Shorts: U.S.

Pentagon presses Syria, Lebanon on Hezbollah

washington (jta) | The U.S. military is coordinating with Lebanon and Syria in an attempt to stop Hezbollah from launching rockets into Israel.

“We are only initiating our relationships with those two countries, and we expect that to increase,” Lt. Gen. Lance Smith, deputy commander of Centcom, the U.S. Central Command, said Nov. 18 in a Washington news conference. “But we obviously have great concern about the rockets and the efforts of Hezbollah in the area.”

U.S. and U.N. officials condemned recent rocket attacks on northern Israel believed to have been fired by the Lebanese Shi’ite militia.
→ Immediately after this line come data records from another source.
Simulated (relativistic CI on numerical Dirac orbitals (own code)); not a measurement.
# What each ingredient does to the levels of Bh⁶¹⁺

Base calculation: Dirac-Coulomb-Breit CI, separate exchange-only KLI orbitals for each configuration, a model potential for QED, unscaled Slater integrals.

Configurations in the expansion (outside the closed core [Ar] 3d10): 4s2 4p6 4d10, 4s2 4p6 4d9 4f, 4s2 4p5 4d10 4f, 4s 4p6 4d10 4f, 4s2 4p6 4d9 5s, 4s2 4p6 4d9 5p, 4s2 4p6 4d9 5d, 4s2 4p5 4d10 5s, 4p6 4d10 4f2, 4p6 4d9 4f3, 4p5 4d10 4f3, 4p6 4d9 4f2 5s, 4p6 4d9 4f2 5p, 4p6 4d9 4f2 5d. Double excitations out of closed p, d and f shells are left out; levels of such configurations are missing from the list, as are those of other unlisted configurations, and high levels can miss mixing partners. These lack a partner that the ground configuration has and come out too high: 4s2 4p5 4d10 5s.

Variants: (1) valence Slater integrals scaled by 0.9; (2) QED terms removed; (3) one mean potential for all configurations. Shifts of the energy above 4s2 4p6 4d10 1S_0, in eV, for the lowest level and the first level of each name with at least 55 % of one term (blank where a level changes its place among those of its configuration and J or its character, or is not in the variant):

Scalia says U.S. not religion-neutral

new york (ap) | Supreme Court Justice Antonin Scalia says a religion-neutral government doesn’t fit with an America that reflects belief in God in everything from its money to its military.

Scalia told an interfaith conference at a New York synagogue that courts should consider that heritage in making their rulings.

In Europe, Scalia noted, religion-neutral leaders almost never publicly use the word “God.” But he asked, “Did it turn out that, by reason of the separation of church and state, the Jews were safer in Europe than they were in the United States of America?” He added, “I don’t think so.”

Scalia said official examples of the presence of faith go back to America’s Founding Fathers — the word “God” on U.S. currency, chaplains in the military and the legislature, real estate tax-exemptions for houses of worship and the phrase “under God” in the Pledge of Allegiance.

Lobbyist wanted Indians to benefit Jewish school

washington (jta) | A Jewish lobbyist under investigation by Congress reportedly asked American Indian tribal elders to name a Jewish school as a life insurance beneficiary in payment for lobbying services.

The Senate Indian Affairs committee heard evidence Nov. 17, regarding allegations that Jack Abramoff charged the Tigua tribe excessive fees for lobbying to allow the tribe to open casinos in Texas, the Washington Post reported Nov. 18.

Abramoff allegedly had been paid previously by competing tribes in a successful effort to shut down the Tiguas’ casinos; he then offered his services to the Tiguas, who were unaware of his earlier work. When the Tiguas ran out of money in 2003, having paid Abramoff millions of dollars in lobbying fees, he offered to continue representing them if elders named the Eshkol school he founded in suburban Maryland in their life insurance policies. The elders refused.

Federations blast divestment

new york (jta) | The North American Jewish federation system is opposing efforts by the Presbyterian Church USA to divest from companies that do business with Israel.

In the wake of the church’s decision to begin a “phased selective divestment” process and the subsequent move by Episcopalians to consider divestment, the United Jewish Communities’ board of trustees voted unanimously last week to take opposing action.

The UJC resolution “recommends that federations, community relations councils and other Jewish organizations take actions at the national and local levels aimed at convincing the leadership of the Presbyterian Church to rescind its divestment decision, and demonstrating to other church groups both the seriousness with which the American Jewish community views divestment and that divestment from Israel is counterproductive in helping to build an enduring peace between Israel and her neighbors.”

Bush honors neoconservatives

washington (jta) | President Bush awarded Humanities Medals to two prominent Jewish neoconservatives, Gertrude Himmelfarb and Hilton Kramer. The two joined other Arts and Humanities medal winners at a White House ceremony on Wednesday, Nov. 17.

Himmelfarb is an essayist and historian. Kramer is editor and publisher of New Criterion, a neoconservative journal of cultural criticism.

Specter OK’d after all

washington (jta) | Sen. Arlen Specter (R-Pa.) — under fire for two weeks for suggesting that judicial appointees who oppose abortion would have a hard time being confirmed in the Senate — won the support of colleagues to serve as chair of the Senate Judiciary Committee.

Several conservative groups did not want Specter, the senior Jewish Republican senator, to serve as chair of the committee, which reviews judicial appointments.